# D'Alembert operator

wave operator, d’Alembertian

The second-order differential operator that in Cartesian coordinates assumes the following form: $$\Box u \stackrel{\text{df}}{=} \Delta u - \frac{1}{c^{2}} \frac{\partial^{2} u}{\partial t^{2}},$$ where $\Delta$ is the Laplace operator and $c$ is a constant. Its form in spherical coordinates is: $$\Box u = \frac{1}{r^{2}} \frac{\partial}{\partial r} \left[ r^{2} \frac{\partial u}{\partial r} \right] + \frac{1}{r^{2} \sin(\theta)} \frac{\partial}{\partial \theta} \left[ \sin(\theta) \frac{\partial u}{\partial \theta} \right] + \frac{1}{r^{2} {\sin^{2}}(\theta)} \frac{\partial^{2} u}{\partial \phi^{2}} - \frac{1}{c^{2}} \frac{\partial^{2} u}{\partial t^{2}};$$ in cylindrical coordinates: $$\Box u = \frac{1}{\rho} \frac{\partial}{\partial \rho} \left[ \rho \frac{\partial u}{\partial \rho} \right] + \frac{1}{\rho^{2}} \frac{\partial^{2} u}{\partial \phi^{2}} + \frac{\partial^{2} u}{\partial z^{2}} - \frac{1}{c^{2}} \frac{\partial^{2} u}{\partial t^{2}};$$ in general curvilinear coordinates: $$\Box u = \frac{1}{\sqrt{- g}} \frac{\partial}{\partial x^{\nu}} \left[ \sqrt{- g} g^{\mu \nu} \frac{\partial u}{\partial x^{\mu}} \right],$$ where $g$ is the determinant of the matrix $[g^{\mu \nu}]$ formed from the coefficients of the metric tensor $g^{\mu \nu}$.

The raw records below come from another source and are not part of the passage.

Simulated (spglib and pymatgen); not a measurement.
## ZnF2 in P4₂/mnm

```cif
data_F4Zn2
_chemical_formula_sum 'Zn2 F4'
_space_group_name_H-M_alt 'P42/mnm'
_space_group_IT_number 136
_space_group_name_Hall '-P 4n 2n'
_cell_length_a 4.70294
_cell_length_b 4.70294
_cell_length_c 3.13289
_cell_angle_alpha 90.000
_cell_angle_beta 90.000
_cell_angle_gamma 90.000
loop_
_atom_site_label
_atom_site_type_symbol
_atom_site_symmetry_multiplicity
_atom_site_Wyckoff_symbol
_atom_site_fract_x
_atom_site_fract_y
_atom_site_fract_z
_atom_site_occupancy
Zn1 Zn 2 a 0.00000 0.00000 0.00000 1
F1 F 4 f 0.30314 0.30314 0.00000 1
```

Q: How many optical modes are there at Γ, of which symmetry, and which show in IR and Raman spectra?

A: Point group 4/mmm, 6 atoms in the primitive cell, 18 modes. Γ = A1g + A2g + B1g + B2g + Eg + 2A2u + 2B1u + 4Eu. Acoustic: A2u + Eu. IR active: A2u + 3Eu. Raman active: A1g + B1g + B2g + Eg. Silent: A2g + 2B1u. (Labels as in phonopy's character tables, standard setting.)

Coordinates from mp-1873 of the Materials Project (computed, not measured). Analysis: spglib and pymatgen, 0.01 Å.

Named after J. d’Alembert (1747), who considered its simplest form when solving the one-dimensional wave equation.

In the last equation above, the Einstein summation convention applies to the right-hand side (i.e., there is a summation involved over all indices $\mu,\nu$).